Getting the World to Comply With the US Huawei Ban Won’t Be Easy

The question of enforcement is critical.

Getting the World to Comply With the US Huawei Ban Won’t Be Easy
Credit: Wikimedia Commons/ Christine und Hagen Graf

Is the U.S. already struggling to force companies to comply with its ban on trade with the Chinese firm Huawei? A recent New York Times article suggests that the answers is yes, and that U.S. firms are already trying to find loopholes and work-arounds to continue trade with Huawei.

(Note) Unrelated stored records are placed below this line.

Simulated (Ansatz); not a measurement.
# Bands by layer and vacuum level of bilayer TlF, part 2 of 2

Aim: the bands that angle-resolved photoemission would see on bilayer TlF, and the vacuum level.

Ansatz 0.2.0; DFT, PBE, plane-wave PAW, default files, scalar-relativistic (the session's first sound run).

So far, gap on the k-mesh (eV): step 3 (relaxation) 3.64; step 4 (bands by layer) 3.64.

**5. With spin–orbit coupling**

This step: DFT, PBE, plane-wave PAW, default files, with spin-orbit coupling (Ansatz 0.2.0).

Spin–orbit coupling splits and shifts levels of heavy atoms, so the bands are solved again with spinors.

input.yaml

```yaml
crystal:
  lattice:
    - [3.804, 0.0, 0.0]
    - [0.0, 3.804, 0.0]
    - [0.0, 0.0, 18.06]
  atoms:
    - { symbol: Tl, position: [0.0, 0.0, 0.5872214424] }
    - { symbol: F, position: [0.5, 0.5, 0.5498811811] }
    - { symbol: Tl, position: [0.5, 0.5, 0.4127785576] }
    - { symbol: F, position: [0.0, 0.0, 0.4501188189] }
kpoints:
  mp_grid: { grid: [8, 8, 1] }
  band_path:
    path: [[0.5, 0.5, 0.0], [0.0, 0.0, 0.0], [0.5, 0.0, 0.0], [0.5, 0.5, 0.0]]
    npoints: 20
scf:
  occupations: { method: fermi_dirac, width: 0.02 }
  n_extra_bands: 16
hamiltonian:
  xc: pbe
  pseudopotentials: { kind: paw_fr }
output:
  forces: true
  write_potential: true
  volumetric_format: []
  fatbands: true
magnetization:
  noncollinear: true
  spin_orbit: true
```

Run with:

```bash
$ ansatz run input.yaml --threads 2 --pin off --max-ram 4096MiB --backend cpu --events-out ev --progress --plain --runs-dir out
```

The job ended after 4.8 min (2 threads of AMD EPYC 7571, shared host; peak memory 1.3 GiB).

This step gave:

That the U.S. would run into enforcement problems isn’t surprising. The U.S. government has long struggled to force companies to abide by technology transfer rules. Firms typically choose to cooperate with China because they see some gain, whether access to workers, markets, or resources, and very often price concerns about technology theft into the deals they’re making. Forcing compliance with rules is difficult, because U.S. regulators don’t have much access to what actually happens on Chinese factory floors, and U.S. companies have little incentive to be transparent about their activities. Moreover, the U.S. government has long been loath to punish companies for suspected transgressions, and American companies have lots of tools for getting around the rules imposed by the Trump administration.

Enforcement difficulties speak to a basic problem with existing policy: U.S. companies have conflicting incentives with respect to working with China. Banning sales to Huawei has the potential to inflict a great deal of harm on the Chinese firm, but American companies also benefit from the trade. Even companies that sign on to the overall logic of the trade war can gain by free-riding, just as companies sold prohibited technology to the Soviet Union during the Cold War. And many American producers have expressed concern that China will develop technological work-around that will alleviate their dependence on U.S. goods.

This is an important speed bump on the path to weaponizing interdependence. Interdependence links not just states, but also constituencies within states. Those constituencies include not just private companies, but also state-owned enterprises, labor unions, hybrid organizations (higher education institutions in the United States, for example), and a variety of others who have benefited from the fruits of interdependence. Weaponizing interdependence requires the consent, or at least the acquiescence, of those constituencies. If the Trump administration cannot force U.S. companies to stop dealing with Huawei (through the myriad of shady means they have for continuing relations), then its efforts to weaponize interdependence may fail. It is possible, although not certain, that recognition of this may be motivating China’s apparent hard-line stance in upcoming trade negotiations. In any case, trade wars are fun and easy to win, until the companies waging them need to pay the costs.